These vulgar occupations for an artiste will make many a reader smile, but when a man cannot afford to keep a servant, and the quality of the dinner, consisting of a single dish, depends on the care devoted to it, it is better to pocket one’s dignity and attend to the culinary department, at any rate, without feeling false shame. However, it appears that I performed my confidential mission admirably, for my exactitude gained me abundant praise. Still, I must confess that I had very slight talent for cooking, and this boasted exactitude was produced by my fear of incurring the reproaches of my head cook.
This humble existence was less painful to me than I had imagined. I had always been moderate, and the privation of succulent dishes affected me very little. My wife, surrounded by her children, to whom she devoted her utmost care, seemed equally happy, while hoping for better times to come.
I had resumed my first trade, that of repairing watches and clocks. Still, this was only to secure our hand-to-mouth existence, for all the while I was repairing I was meditating a piece of clockwork, the success of which restored some ease to our household. It was an alarum, which was thus arranged:
You placed it by your side when you went to bed, and, at the hour desired, a peal aroused the sleeper, while, at the same time, a ready lighted candle came out from a small box. I was the prouder of this invention and its success, as it was the first of my ideas which produced me any profit.
This “alarum-light,” as I christened it, was so popular that, in order to satisfy the great demand for it, I was obliged to add a workshop to my rooms and hire several workmen. Encouraged by such a favorable result, I turned my attention afresh to inventions, and gave a free scope to my imagination. I succeeded in making several more toys, among which was one which my readers will probably remember to have seen in the shop-windows. It was a glass dial, mounted on a column of the same material. This “mysterious clock” (as I called it), although entirely transparent, indicated the hour with the greatest exactness, and struck, without any apparent mechanism to make it move. I also constructed several automata, such as a conjurer playing with cups, a dancer on the tight-rope, singing birds, &c.
It may strike the reader that, with so many strings to my bow, and such amusing toys to make, my situation would be considerably improved, but it was not so. Each day, on the contrary, produced fresh trouble in my trade as well as in my household, and I even saw a financial crisis approaching which I found it impossible to prevent.
The cause of this result was very simple. While engaged with the mechanical toys I have just mentioned, I still worked at my theatrical automata, for which my passion had been again aroused by my present labors. Like the gambler, who throws his last farthing on the board, I invested all my earnings in my theatrical preparations, hoping these would soon repay me for my sacrifices with a hundred per cent. profit.
But it was fated that I should no sooner see the realization of my projects close at hand, than an unforseen event should remove it again from my grasp. I had a sum of two thousand francs to pay at the end of the month; I had not a penny to meet it, and I had only three days left before the bill I had accepted became due.

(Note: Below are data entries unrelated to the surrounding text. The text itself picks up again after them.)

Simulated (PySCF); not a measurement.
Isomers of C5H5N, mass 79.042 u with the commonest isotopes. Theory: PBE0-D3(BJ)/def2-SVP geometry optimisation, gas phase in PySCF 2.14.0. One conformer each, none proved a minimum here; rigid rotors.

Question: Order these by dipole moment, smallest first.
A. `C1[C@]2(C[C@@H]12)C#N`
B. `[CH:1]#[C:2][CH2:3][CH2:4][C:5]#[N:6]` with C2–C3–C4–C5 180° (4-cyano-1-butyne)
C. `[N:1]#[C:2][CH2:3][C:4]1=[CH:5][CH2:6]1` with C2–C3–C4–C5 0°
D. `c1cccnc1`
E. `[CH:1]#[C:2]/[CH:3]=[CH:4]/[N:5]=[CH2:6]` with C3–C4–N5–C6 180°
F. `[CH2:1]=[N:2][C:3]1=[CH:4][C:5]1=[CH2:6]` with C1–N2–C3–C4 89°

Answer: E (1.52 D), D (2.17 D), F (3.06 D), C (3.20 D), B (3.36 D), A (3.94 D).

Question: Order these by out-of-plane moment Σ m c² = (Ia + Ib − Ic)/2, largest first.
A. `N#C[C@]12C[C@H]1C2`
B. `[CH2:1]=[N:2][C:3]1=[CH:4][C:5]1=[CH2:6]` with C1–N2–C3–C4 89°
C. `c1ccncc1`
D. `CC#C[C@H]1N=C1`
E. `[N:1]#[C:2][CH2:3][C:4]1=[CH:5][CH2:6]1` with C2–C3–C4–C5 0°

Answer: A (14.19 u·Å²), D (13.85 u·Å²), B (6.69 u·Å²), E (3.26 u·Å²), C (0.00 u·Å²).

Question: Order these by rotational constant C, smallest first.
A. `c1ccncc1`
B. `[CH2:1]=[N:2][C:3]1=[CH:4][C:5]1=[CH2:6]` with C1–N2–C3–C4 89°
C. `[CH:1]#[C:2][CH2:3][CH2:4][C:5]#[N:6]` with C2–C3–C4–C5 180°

Never did an embarrassment arrive more inopportunely! I had just formed the plan of an automaton in which I placed the greatest hopes. It was a “writing and drawing automaton,” answering in writing or emblematic designs questions proposed by the spectators, and I intended to employ this figure between the performances in my future theatre.
Once more was I obliged to check the flight of my imagination to absorb myself in the vulgar and difficult problem of meeting a bill when you have no money. I might, it is true, have saved myself all trouble by applying to my friends, but prudence and delicacy rendered it my duty to pay it from my own resources. Providence, doubtlessly, recognized the merit of my resolution, for she sent me a saving idea.